Let’s face it, parenting requires a lot of energy. Mothers pour their hearts and souls into their children’s lives. Fatigue causes many absent minded goof-ups.
Here are some of the answers I received when I asked moms I know to finish this sentence: You know you’re overtired and need a break when:
You buy a week’s worth of groceries, load them in the trunk, hop into the passenger seat, and wait for your husband to get in and drive when you suddenly realize you’re by yourself.
You turn down an aisle in the supermarket and go to reach for a turn signal on your shopping cart.
You get upset with your child for doing something you disapprove of, but they tell you that you gave them permission. You then recall giving them permission and wonder why you did.
You’re about to cook a meal and open a package of food. You throw the food item in the trash and put the wrapper on the counter. After a lengthy search for the food item, you realize what you did, but have no recollection of throwing the food away.
You put diaper ointment on your toothbrush.
You spray hairspray under your armpits.
You tell the friend you’re talking to on the phone, “Hang on a minute,” and go to do something. Then you forget all about the friend you left hanging on the phone.
You put the dry cereal in the refrigerator and the milk in the cupboard.
Here’s an incident from years ago when cell phones were much bigger: You grab your cell as you’re rushing to the school office. Once there, you set your cell on the counter, waiting for the secretary to help you. She looks at you with a puzzled expression and asks why you brought your remote control.
You’re in a hurry and drive through a fast food restaurant to get a quick dinner for the family. You pay for the order and get halfway home when you realize you drove off without the food.
You pay the cashier at the gas station for $25 of gas on pump #3. As you’re driving down the freeway a couple miles down the road, you realize you forgot to pump the gas.
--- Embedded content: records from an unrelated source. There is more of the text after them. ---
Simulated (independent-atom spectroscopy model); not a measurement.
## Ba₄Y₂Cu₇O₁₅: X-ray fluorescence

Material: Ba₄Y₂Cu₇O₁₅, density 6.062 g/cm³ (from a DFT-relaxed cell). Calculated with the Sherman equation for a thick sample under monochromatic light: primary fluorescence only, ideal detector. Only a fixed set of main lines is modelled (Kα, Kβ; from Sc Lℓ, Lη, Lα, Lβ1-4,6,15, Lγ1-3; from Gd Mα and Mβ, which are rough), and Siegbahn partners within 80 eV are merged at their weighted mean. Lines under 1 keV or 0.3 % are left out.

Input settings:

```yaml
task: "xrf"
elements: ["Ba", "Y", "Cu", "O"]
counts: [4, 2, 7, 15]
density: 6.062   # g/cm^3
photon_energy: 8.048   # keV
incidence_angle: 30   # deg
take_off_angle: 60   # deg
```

You have a hectic day running many errands. When you get home, you put your feet up to sit back and relax. You’re horrified when you look down and notice that you’re wearing two different shoes.
People ask how old your baby is. You answer, “He’s a seven-month-year-old. You realize you misspoke and added the word “year,” but you still say it every time someone asks.
Your lips are chapped. You grab a tube of chapstick off the kitchen counter and apply it to your lips as your husband stands there gawking at you in disbelief. Then you notice that you used your six-year-old’s glue stick, not chapstick.
So, moms, when you find yourself doing silly things, rest assured that you’re not alone. I hope you have a wonderful, relaxing Mother’s Day.